Mr. Mackenzie: Mr. Speaker, I am pleased to participate and am particularly pleased to end in the windup position. I have found it interesting to listen to my colleagues in the other two parties and I want to congratulate them for the work they put into this report. I am very pleased, in listening to the quotes that I heard from the chairman of the committee, that he recognizes just exactly how reasonable this party was in that debate.

We may have moved the three or four substantive sections that went into the report and we may have had some disagreement with our colleagues from the other two parties. But we did not try to take over the world or try to take over everything in Ontario in the interim report or even suggest any such course of action. I am pleased there is some recognition, at least from the chairman of the committee on the Conservative side of the House, that we played a role of total reason in the debate that went on.

I also want to say I have a little difficulty with my colleagues next door.

Mr. Kerrio: You are always going to have difficulties with us.
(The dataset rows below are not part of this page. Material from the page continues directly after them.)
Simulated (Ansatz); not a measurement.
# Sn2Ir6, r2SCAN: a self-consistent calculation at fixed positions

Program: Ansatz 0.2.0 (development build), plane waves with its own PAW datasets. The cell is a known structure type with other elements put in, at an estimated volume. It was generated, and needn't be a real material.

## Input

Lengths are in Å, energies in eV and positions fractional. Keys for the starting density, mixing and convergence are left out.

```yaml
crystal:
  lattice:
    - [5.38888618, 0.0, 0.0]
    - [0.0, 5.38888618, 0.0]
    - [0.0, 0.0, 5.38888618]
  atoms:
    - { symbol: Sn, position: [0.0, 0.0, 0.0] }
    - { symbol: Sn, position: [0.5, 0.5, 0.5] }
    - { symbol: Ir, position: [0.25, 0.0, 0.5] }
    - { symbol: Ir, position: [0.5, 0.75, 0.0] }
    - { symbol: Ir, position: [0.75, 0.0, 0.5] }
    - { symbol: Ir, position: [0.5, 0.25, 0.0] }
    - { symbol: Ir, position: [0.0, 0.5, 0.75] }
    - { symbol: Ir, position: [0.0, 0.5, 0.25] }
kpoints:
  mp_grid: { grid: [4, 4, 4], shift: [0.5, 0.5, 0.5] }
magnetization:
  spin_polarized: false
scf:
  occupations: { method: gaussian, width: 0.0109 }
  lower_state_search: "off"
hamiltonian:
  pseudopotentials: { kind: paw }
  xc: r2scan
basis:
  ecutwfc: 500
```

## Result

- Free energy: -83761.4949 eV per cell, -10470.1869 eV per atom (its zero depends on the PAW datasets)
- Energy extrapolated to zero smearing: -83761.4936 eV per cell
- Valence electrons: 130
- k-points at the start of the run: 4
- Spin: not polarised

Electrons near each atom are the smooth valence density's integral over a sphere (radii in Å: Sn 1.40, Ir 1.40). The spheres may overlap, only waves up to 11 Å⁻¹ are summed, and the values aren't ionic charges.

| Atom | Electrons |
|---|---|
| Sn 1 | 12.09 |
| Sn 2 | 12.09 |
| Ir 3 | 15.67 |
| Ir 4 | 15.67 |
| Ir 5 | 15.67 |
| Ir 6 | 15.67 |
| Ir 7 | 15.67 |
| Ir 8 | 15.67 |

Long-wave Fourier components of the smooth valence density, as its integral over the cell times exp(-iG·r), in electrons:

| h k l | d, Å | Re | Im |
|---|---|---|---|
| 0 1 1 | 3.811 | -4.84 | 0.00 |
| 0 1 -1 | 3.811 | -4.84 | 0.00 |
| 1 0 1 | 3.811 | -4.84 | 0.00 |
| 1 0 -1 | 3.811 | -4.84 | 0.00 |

Mr. Mackenzie: I cannot understand how we get a call from some of them to have a totally impartial point of view and to make sure there is the same input into the situation from labour as there is from business. We are not showing bias on one side or the other on the issue. One of the things that was agreed to, as I understand it, without dissent, was a very clear paragraph in the preliminary observation. It is something that was clear to all of us. The paragraph simply says, “It is equally clear in these cases” -- and we are referring to all the cases that were before us -- “that the unions representing the workers had no influence in terms of the closure decision.” I do not think I will get an argument from anybody on that. “The union’s role was reduced to that of trying to negotiate the best possible settlement after the fact.”

It certainly indicates that they did not have the influence there to begin with. I do not mind showing a bit of bias in this House. I happen to think a lot of things we are talking about are common sense. We have had a heck of a time convincing the other two parties of this fact. If I am going to show a bias, I want it clearly on the record that that bias is going to be a bias towards the workers and their organizations in this province.

Mr. O’Neil: You do not represent all the workers.

Mr. Mackenzie: I have never tried to say I do represent all the workers. I will take my chances in a comparison with either of the other two parties. I simply want to make it clear there are a few significant things in the report.


Mr. Deputy Speaker: Order.

Mr. Mackenzie: The first significant thing in the report is the severance pay recommendation. I am pleased that finally it was a unanimous recommendation of the committee. I will point out that it was moved and supported the first time around. It was reinforced in placing it in the interim report by a larger vote, a unanimous vote. I hope that it did have some influence on the minister’s statement earlier today, which I have only had a chance to read within the last few minutes. I do not share the chairman’s concern that making the statement somehow or other pre-empts some of our work or undermines some of our work, because I think the motion was put and supported on the basis of the need for some immediate interim protection.

I would rather have seen it passed and included in Bill 191 and that bill proceeded with. But certainly I take -- I have to take -- the minister and the government on good faith when they say that as soon as this House comes back again -- and I recognize in the interim they will use it for the best political mileage they can -- but I hope we will see the legislation back in and severance pay retroactive as the committee has recommended, that is, one week’s pay based on every year of service.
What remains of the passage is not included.